Search code examples
cudacpu-registersrestrict-qualifier

Can a const * __restrict__ increase cuda register usage?


Because my pointers are all pointing to non-overlapping memory I've went all out and replaced my pointers passed to kernels (and their inlined functions) to be restricted, and to made them const too, where ever possible. This however increased the register usage of some kernels and decreased it for others. This doesn't make make much sense to me.

Does anybody know why this can be the case?


Solution

  • Yes, it can increase register usage.

    Referring to the programming guide for __restrict__:

    The effects here are a reduced number of memory accesses and reduced number of computations. This is balanced by an increase in register pressure due to "cached" loads and common sub-expressions.

    Since register pressure is a critical issue in many CUDA codes, use of restricted pointers can have negative performance impact on CUDA code, due to reduced occupancy.

    const __restrict__ may be beneficial for at least 2 reasons:

    1. On architectures that support it, it may enable the compiler to discover uses for the constant cache which may be a performance-enhancing feature.

    2. As indicated in the above linked programming guide section, it may enable other optimizations to be made by the compiler (e.g. reducing instructions and memory accesses) which also may improve performance if the corresponding register pressure does not become an issue.
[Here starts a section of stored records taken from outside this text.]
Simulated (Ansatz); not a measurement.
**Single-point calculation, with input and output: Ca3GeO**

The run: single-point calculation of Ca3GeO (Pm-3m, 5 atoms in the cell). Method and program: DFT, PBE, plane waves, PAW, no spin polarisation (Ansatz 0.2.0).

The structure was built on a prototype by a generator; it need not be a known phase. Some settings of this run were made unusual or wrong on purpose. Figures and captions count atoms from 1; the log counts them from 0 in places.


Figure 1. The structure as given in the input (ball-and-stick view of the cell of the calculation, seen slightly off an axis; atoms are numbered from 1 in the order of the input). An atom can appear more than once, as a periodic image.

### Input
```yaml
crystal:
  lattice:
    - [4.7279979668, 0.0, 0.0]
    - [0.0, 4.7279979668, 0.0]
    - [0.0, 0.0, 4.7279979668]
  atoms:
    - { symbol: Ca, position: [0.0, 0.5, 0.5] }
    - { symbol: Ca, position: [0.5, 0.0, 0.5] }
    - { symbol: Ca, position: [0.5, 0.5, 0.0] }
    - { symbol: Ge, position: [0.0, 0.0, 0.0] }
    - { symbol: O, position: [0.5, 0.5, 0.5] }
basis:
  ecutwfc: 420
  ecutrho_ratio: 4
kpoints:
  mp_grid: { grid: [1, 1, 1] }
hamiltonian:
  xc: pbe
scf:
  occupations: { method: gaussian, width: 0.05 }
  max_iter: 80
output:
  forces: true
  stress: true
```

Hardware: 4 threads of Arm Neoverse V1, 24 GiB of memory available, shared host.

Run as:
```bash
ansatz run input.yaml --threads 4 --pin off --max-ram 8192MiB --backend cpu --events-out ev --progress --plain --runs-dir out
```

    Reducing instructions and memory accesses leading to increased register pressure may be non-intuitive. Let's consider the example given in the above programming guide link:

    void foo(const float* a, const float* b, float* c) { 
      c[0] = a[0] * b[0]; 
      c[1] = a[0] * b[0]; 
      c[2] = a[0] * b[0] * a[1]; 
      c[3] = a[0] * a[1]; 
      c[4] = a[0] * b[0]; 
      c[5] = b[0]; ... }
    

    If we allow for pointer aliasing in the above example, then the compiler can't make many optimizations, and the compiler is essentially reduced to performing the code exactly as written. The first line of code:

      c[0] = a[0] * b[0]; 
    

    will require 3 registers. The next line of code:

      c[1] = a[0] * b[0]; 
    

    will also require 3 registers, and because everything is being generated as-written, they can be the same 3 registers, reused. Similar register reuse can occur for the remainder of the example, resulting in low overall register usage/pressure.

    But if we allow the compiler to re-order things, then we must have registers assigned for each value loaded up front, and reserved until that value is retired. This re-ordering can increase register usage/pressure, but may ultimately lead to faster code (or it may lead to slower code, if the register pressure becomes a performance limiter.)